I found yet another great article that provided me some fresh insight for my small business at The Write Hand, LLC and reminded me of a few things I need to never forget. If you are a small business owner, I think you will like this article by Clate Mask from Small Business Trends online
Running a small business can be chaotic. It’s easy to get sucked into the day-to-day operations required to keep things running smoothly and profitably. By taking the time to invest in a strategic planning process, you’re saying, “I am ready to take this business to the next stage of success.”
I’d like to share the best practices I’ve used to grow Infusionsoft from a start-up with a handful of employees to a thriving, venture-backed organization with 450 employees. They are rooted in the philosophies of experts like Jim Collins, Verne Harnish and Tyler Norton and vetted over 10 years of real-world application. I believe in this process and its power to help small businesses achieve success, and I know it can help you too. So let’s get started.
Strategic Planning for Small Business
1. Articulate Your Vision—Your Purpose, Mission & Core Values
Creating, articulating and sticking to your vision is the single most important job you have as a leader. A clear vision is needed to guide and influence your strategic planning process. Have you ever asked yourself, “What is the purpose of my business?” If not, sit down right now and figure it out. Our purpose at Infusionsoft is quite simply, “To help small businesses succeed.”
Once you’ve clearly articulated why your business exists, it’s time to identify the concrete “what” behind it—the three to five-year Mission you’re embarking on. Your Mission should be bold, inspirational and compelling and just gutsy enough to give you butterflies in your stomach. Think of President Kennedy’s Mission to put a man on the moon and return him safely home within a decade. Our Mission is, “To create and dominate the market of all-in-one sales and marketing software for small businesses, with 100,000 customers worldwide.”
With your Purpose and Mission in place, the last piece you need is Core Values. This is the “how” of your business. Core Values should articulate what is already true about your business and culture, not describe how you want it to be:
- How do you go about your work?
- What do you value in yourself and your employees?
- What characteristics do you want your customers to experience?
These are your Core Values.
Once you have your Purpose, Mission and Core Values in place, it’s your job to hire, train and also fire employees that don’t align to it. It sounds like extra work, but you’ll actually discover that finding good people is much easier when you’ve clearly articulated your Vision. At Infusionsoft, we’ve found that our Purpose, Mission and Core Values attract the right candidates and repel the wrong ones.

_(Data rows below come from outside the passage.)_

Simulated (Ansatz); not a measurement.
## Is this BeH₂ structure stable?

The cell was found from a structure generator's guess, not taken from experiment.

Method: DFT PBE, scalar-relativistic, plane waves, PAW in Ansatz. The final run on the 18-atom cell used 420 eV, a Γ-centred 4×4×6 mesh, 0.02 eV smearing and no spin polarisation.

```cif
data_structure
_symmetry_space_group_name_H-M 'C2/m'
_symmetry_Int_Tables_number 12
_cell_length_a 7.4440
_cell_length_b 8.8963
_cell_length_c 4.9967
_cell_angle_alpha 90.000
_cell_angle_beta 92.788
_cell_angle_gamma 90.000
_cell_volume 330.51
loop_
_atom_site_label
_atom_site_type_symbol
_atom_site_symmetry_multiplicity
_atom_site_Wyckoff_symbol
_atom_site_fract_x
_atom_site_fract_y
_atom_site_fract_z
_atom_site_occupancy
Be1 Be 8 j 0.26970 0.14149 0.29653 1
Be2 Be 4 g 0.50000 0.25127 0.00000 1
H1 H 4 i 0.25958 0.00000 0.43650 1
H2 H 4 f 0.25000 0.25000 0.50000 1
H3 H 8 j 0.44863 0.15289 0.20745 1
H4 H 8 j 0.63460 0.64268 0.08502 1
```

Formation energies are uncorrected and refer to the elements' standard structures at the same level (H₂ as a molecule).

2. Understand How Strategy Drives the Plan
When you take the time to define the why, what and how of your business, you’re ready to identify strategies to achieve your Mission. To determine what those strategies should be, examine the company strengths that you can employ to achieve a strong return on your investments. Look for resources and capabilities you can leverage for maximum gain. To develop a competitive advantage that is sustainable, I recommend focusing on no more than three to five core strengths.
I firmly believe that strategy is an exercise in saying “no.” Focus is an incredible thing. Just think about the power that’s achieved when you focus a magnifying glass on a very small area. By focusing your resources on a few core areas, you maximize your chances of success.
Remember: Identify three to five strategies that are borne out of your greatest strengths, all highly focused on achieving your Mission.
3. Link Your Vision to the Annual and Quarterly Priorities
It can sometimes be a challenge to bridge the gap between your long-term vision and the daily operations. The structure we use to bridge this gap is called our “Strategy Planning Methodology.” It breaks down our current Mission into the annual and quarterly priorities we need to complete in order to achieve our Mission. The work of the quarterly priorities then gets broken down into SMART (Specific, Measurable, Achievable, Relevant and Time-Bound) objectives that are owned by employees and have deliverables.
Here’s a closer look at the structure of our Strategy Planning Methodology:
- Mission: This is typically achievable in three to five years. It should be bold and exciting.
- Strengths to Leverage: Three to five key strengths you will need to use to achieve your Mission.
- Strengths to Develop: Three to five strengths you will need to develop to achieve your Mission.
- Annual Priorities: Three to five priorities you will focus on this year to leverage your current strengths or develop new strengths to get closer to reaching your Mission. It important to remember that the annual priorities must: Support the current mission, be set annually by the leaders and not become individualized by department or employee.
- Quarterly Priorities or Tactical Operating Priorities: Three to five priorities that support the annual priorities.
- SMART Objectives: Projects and/or tasks that are required to accomplish the quarterly priorities.
Using this Strategy Planning Methodology makes it possible to connect your Mission to the annual, quarterly and even daily operations of the business.
4. Establish A Rhythm for Success
Strategic planning isn’t a one-time event. Once you’ve laid out your strategy, it’s crucial to stay focused over the long-term. I’ve found that it’s vital to schedule a steady rhythm of productive meetings—annually, quarterly, monthly, weekly and daily. During these meetings, evaluate the plan, what’s working and what needs to be adjusted. You may be tempted to skip these meetings, but don’t do it. You’ll waste a lot more time throughout the week, month and quarter if you’re not clear on your goals. Make this investment in regular meetings and you’ll get the best thing to help you succeed—confidence.
As an entrepreneur, I’ve always believed in measuring performance to help people and companies make steady progress toward their goals. One of my favorite quotes is:
“Where performance is measured, performance improves. Where performance is reported, performance improves dramatically. Where performance is reported publicly, performance improves exponentially.”
At the end of every quarter, each department goes through what we call a SWOT + exercise. During this time we do a SWOT analysis where we analyze our strengths, weaknesses, opportunities and threats. We take it a step further by evaluating the accomplishments, lessons learned and strategic issues from the quarter. (How do we achieve X outcome, given Y situation?)
By doing this, we are able to make informed decisions about what the next quarterly priorities should be.
Effective strategic planning is the linchpin for your long-term business success. Grounded in your Purpose, Mission and Core Values, a solid strategy can help you develop a plan of action and maximize your likelihood of success in achieving your vision.